Opening Remarks of the Chairman of the Seventh General Synod of Hong Kong Sheng Kung Hui

(Paul Kwong, Archbishop and Primate of HKSKH)

Dear Synod Members,

Welcome to the Seventh General Synod of Hong Kong Sheng Kung Hui (HKSKH). The theme of this General Synod is “For A Better Tomorrow”. It means that the goal of this General Synod is to effectively and faithfully carry out God’s mission to us as a Church now and in future. As such, the main purpose of all motions is to perfect and to rationalize organisational structures, liturgies, and evangelizing ministries.

Motions proposed to this General Synod can be divided into three categories. The first category is the proposed amendments to the Constitution and Canons. This year is the 18th anniversary of the founding of the Province of HKSKH. Being a young Province, the operation of HKSKH requires continual improvements in response to its nature, environment and resources. Apart from perfecting relevant provisions, the principle and purpose of the proposed amendments aim to expand the three-tier system of the Church’s representative councils so that more lay people would be encouraged to participate in policy making and implementation at the levels of vestry, diocesan synod and General Synod, and in the election of bishops.

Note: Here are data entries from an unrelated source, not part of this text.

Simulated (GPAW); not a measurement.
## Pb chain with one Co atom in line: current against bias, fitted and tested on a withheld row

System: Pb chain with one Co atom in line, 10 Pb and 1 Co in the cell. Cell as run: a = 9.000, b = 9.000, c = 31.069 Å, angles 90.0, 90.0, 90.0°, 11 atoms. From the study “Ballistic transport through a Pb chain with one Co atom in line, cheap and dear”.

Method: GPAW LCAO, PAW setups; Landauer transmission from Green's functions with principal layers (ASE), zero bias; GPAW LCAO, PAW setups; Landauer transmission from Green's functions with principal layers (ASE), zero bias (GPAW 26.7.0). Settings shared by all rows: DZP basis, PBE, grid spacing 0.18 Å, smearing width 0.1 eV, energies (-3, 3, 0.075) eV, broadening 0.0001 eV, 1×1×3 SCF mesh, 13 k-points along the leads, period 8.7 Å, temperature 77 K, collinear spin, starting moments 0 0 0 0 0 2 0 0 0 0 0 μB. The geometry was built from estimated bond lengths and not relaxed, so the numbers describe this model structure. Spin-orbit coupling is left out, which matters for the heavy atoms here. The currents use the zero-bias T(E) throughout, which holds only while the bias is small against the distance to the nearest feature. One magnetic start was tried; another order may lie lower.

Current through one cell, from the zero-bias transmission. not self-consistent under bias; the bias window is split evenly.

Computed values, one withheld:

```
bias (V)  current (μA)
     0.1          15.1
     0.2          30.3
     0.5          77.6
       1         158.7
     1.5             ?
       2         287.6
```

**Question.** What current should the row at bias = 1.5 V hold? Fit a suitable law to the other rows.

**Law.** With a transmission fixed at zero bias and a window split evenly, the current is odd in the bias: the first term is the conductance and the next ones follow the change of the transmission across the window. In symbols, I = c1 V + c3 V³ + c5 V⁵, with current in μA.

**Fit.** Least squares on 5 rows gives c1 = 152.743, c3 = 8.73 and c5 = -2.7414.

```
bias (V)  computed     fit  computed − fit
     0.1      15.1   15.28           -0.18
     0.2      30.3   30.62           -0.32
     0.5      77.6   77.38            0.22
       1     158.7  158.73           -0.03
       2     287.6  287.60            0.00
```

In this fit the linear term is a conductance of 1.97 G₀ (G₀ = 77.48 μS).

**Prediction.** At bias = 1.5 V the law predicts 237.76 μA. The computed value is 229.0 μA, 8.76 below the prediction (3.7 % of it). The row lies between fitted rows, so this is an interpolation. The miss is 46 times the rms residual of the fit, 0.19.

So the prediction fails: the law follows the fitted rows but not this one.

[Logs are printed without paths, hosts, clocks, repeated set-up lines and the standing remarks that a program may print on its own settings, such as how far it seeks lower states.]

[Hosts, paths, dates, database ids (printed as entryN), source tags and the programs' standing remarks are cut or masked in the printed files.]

The second category is related to liturgy. Liturgy forms part and parcel of HKSKH. It is the expression of praise to God, which is the most important duty of Christians. Thus, the Church has to renew and enrich liturgy from time to time. Understanding liturgy is not a process of cognitive knowledge; it is through personal participation that liturgy is understood. Should all motions related to liturgy be passed by this General Synod, it would be our duty to implement them in our parishes on Sundays and in Feasts or in Seasons so that congregation members can express their praise and reverence to God through the unity in liturgy.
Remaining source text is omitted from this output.